Keeping your attention in the present is the one of life’s most useful (and underrated) skill. Making presence a habit does much more than make for a peaceful walk to the store. There are actually hundreds of practical applications to practicing everyday mindfulness even if you have no spiritual aspirations at all.

Cravings become obvious and easier to overcome – We all have cravings. From physical to mental they may seem like small things but they can become bigger in life than we expect and if we lose sight of that, we might misunderstand quitting as some big, abstract goal that can never be done now. It works the same with anything else.

We can better understand pain and our reactions to it – If you’re turning away from a sensation of pain, it gets mixed with resentment, wishing, blame, and other kinds of mental neediness. This is what makes pain into suffering. When you put your attention right onto the pain, it’s remarkable how it takes the edge off. It’s still pain, but you know you’re handling it.

Exercise becomes better – As we each age we need to care our bodies in new ways. We need to maintain flexibility, keep the excess weight off and care for our hearts and our mind. I have always taught to keep it simple and present. Just focus on completing the task at hand, one rep at a time, one breath at a time. Keep your mind there.

Food tastes better and you will eat less of it – Try paying full attention to all the sensations of eating a bite of food. Put your fork down between bites to remind you. It takes longer, it tastes better, and for some reason you become satisfied sooner. It’s also easier to negotiate that moment when you decide to stop eating, because you’re not already leaning mentally towards the next bite.

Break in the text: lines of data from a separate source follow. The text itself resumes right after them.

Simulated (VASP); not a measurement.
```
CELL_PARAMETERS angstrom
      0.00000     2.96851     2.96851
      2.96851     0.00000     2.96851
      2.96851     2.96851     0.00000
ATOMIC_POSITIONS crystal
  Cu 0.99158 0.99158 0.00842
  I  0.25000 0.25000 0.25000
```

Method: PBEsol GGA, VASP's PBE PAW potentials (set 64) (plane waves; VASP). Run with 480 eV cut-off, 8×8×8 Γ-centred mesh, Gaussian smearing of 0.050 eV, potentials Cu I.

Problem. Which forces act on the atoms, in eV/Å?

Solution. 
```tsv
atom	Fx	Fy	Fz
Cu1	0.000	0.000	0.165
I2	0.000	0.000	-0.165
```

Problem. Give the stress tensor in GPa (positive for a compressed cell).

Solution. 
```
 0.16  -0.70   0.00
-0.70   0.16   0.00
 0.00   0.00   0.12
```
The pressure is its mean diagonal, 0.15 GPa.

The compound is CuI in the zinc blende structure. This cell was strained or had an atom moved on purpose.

You can figure out “those” moments – When you maintain a state of presence, the introduction of unease is really conspicuous. This makes it pretty easy to identify the thought that set you off. It’s a lot easier to interpret the feelings as a normal, passing reactions, and not lapse into a snowball of thinking that leaves your whole life looking suddenly bleak.

You need a playground in life – When you come back to the present moment, your jumble of thoughts about your life situation shrinks in significance, and the place where you actually are regains its rightful uniqueness. This makes every scene more interesting, because you’re getting your information about it from what it actually is right now, rather than from the rapid-fire associations your mind makes.

You do things differently – When I’m being mindful, I find I’m inclined to hang up my pants instead of dropping them on the floor. It takes virtually the same effort, but one creates a life of clothes on the floor and one creates a life of relative tidiness and self-respect. This is one of the most rewarding parts of the mindfulness habit: an uncanny, real-time sense of the wise thing to do.

Your thoughts don’t hang over everything you do – Rationally, you might realize that there’s no sense thinking about these things except at times you are doing something about them. But if you’re used to living in your head, your obligations visit you constantly on an emotional level, like an expanding cloud that darkens unrelated aspects of your life. The habit of investing your full attention in what you’re doing means learning to let go of thoughts that you’re not going to act on right now. With some practice, you begin to realize that it’s safe to do that.

These are just eight out of hundreds of ways to recognize, refine and apply your attentional skills. It’s all a matter of learning to put your attention on your life minute by minute instead of in the distant future or long gone past. As we learn to let our light shine, we unconsciously give other people permission to do the same. As we are liberated from our own fear, our presence actually liberates others.